Whether you want to display a collection of vintage jewelry or you just hate to hide your favorite pieces while you’re not wearing them, this jewelry frame may be your answer! Made from an old picture frame and a few other supplies, it’s a project that will have you sorting through your treasures to choose just the right pieces to liven your walls.
Open-backed picture frame
Two layers of batting, or an old towel (padding)
Foam core board or corrugated cardboard (backing)
Hot glue gun
- Find an open-backed picture frame. This one was of the highest quality, purchased at great expense… Nah, I’m just messing with you. I bought this one for a dollar at an estate sale. You can use one meant to hold photos if it has a hefty ridge where the back and the glass would go.

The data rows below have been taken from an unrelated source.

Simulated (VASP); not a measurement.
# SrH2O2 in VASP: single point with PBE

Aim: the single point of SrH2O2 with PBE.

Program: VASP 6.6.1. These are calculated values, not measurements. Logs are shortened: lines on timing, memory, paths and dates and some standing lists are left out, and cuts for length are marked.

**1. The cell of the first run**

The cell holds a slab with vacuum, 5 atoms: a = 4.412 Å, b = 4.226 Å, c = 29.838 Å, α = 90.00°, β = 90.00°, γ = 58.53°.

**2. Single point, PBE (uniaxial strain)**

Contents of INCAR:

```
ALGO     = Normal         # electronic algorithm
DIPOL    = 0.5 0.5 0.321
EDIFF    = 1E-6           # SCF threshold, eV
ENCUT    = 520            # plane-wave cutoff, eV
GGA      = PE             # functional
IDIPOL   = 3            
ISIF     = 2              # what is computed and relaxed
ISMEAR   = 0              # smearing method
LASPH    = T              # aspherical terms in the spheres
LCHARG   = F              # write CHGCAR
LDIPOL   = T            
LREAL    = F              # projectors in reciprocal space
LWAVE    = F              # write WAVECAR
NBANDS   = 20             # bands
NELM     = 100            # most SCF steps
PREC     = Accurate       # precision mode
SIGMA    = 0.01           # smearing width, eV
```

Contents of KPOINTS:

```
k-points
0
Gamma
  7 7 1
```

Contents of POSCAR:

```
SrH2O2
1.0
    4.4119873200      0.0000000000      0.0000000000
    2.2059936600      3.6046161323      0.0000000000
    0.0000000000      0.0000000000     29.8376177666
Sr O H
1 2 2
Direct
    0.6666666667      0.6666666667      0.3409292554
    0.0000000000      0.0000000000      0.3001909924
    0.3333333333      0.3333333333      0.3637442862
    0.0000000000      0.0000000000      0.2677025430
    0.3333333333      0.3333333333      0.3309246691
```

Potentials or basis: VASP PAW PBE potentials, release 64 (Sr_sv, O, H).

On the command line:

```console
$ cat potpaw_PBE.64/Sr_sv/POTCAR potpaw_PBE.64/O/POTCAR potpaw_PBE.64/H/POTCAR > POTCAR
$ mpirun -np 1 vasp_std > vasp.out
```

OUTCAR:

- Measure the back of the frame to determine what size your backing should be. If you are using a photo frame, you can measure the glass that you will be discarding.
- Cut your backing 1/8″ smaller than the size you measured.
- Cut your padding and fabric at least two inches larger than your backing.
A note on choosing fabric – avoid high-contrast prints; these can camouflage your jewelry instead of showcasing it. Also avoid directional prints, or anything that may be difficult to align inside the frame. Audition any possible fabric by laying your jewelry on top of it, then taking a photo of it. You will be able to see in the photo whether the jewelry will stand out, or whether it will blend in.
- Place your fabric face down on the table, then layer your padding and your backing on top. Wrap the padding and fabric around to the back of the board, tacking it in place with painter’s tape. (This photo shows the exact opposite of what you should do.)
- Press your assembly into the frame. It should be snug. Remove the painter’s tape.
- Gently tug at the batting from the back to remove any wrinkles or lumps from the front of your assembly. Once it is smooth, do the same with your fabric until you are satisfied with the way your frame looks.
- Trim the batting close to the board edge, being careful not to cut your fabric.
- Hot glue the fabric edges onto your backing.
Congratulations! You’re finished!
When attaching brooches to your frame, try not to stick them into the backing board. Brooches (especially vintage ones) can be fragile, and this can sometimes be too much for them.
Stick a sewing pin into the board from which to hang necklaces, if you wish.